XFEL-based experiments produce mountains of data. At EuXFEL, there are two two-dimensional pixel detectors, which will each deliver 10-40 gigabytes of data every second of an experiment.

Experimental data will be housed in the facility’s online systems and then moved to offline disk-based systems also at the facility where researchers can access and analyze it, says Filipe Maia, a biophysicist at the Uppsala University.

The data torrent makes for “a daunting problem,” says Maia, “and currently there’s clearly a lack of user friendly tools.” This issue is a general trend and not unique to XFEL-based research, but researchers are getting better at handling datasets, which happens also as they familiarize themselves with the increasingly available tools. After publication, he hopes the XFEL-data will be transmitted to an online repository to share it with the community. One such resource is the Coherent X-ray Imaging Data Bank (CXIDB), which he built.

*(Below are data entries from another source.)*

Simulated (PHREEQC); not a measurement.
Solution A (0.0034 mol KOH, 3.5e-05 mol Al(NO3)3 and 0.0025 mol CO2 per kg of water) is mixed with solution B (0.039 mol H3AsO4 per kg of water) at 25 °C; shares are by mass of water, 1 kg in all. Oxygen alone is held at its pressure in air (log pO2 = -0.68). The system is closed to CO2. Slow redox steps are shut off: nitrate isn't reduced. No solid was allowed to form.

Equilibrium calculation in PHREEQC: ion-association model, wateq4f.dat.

Here are some tools for analyzing and managing XFEL data                             

 Resource Description
CASS-CFEL-ASG Suite of tools for real-time monitoring of XFEL experiments, data analysis and visualization, raw data correction, crystal hit finding.
cctbx.xfel Suite of tools for processing measurements made during SFX experiments at an XFEL. Built on Computational Crystallographic Toolbox.
CrystFEL Software suite for processing SFX data.
 Cheetah Data analysis and high-throughput data reduction tools for SFX data.
 Condor Simulation of Flash X-ray imaging to help solve structures without needing crystallization
 Dragonfly  Software/algorithm for single-particle imaging with XFELs
 Hummingbird  Real-time monitoring of XFEL experiments
 Hawk  Package for analyzing and phasing diffraction patterns from single particle-based experiments
 IOTA Spot-finding software for XFEL-based diffraction images. Part of the cctbx.xfel suite.
 OnDA  Real-time monitoring and data analysis of XFEL experiments
 psana  A data analysis framework at LCLS
 SACLA analysis  framework Real-time data processing pipeline at SACLA for serial femtosecond crystallography; it uses modified Cheetah and CrystFEL.
WavePropaGator Software framework for simulating XFEL experiments.
 XATOM  Software calculating and simulating X-ray atom interaction.
Part of the software package Xraypac.
 XMDYN  Simulation tool for modeling dynamics of matter that is exposed to high-intensity X-rays. Part of the software package Xraypac.
 Resources and Portals 
 Coherent X-ray Imaging Data Bank (CXIDB) A database for coherent X-ray imaging experiments.
 LCLS data  analysis  Data analysis resources at LCLS.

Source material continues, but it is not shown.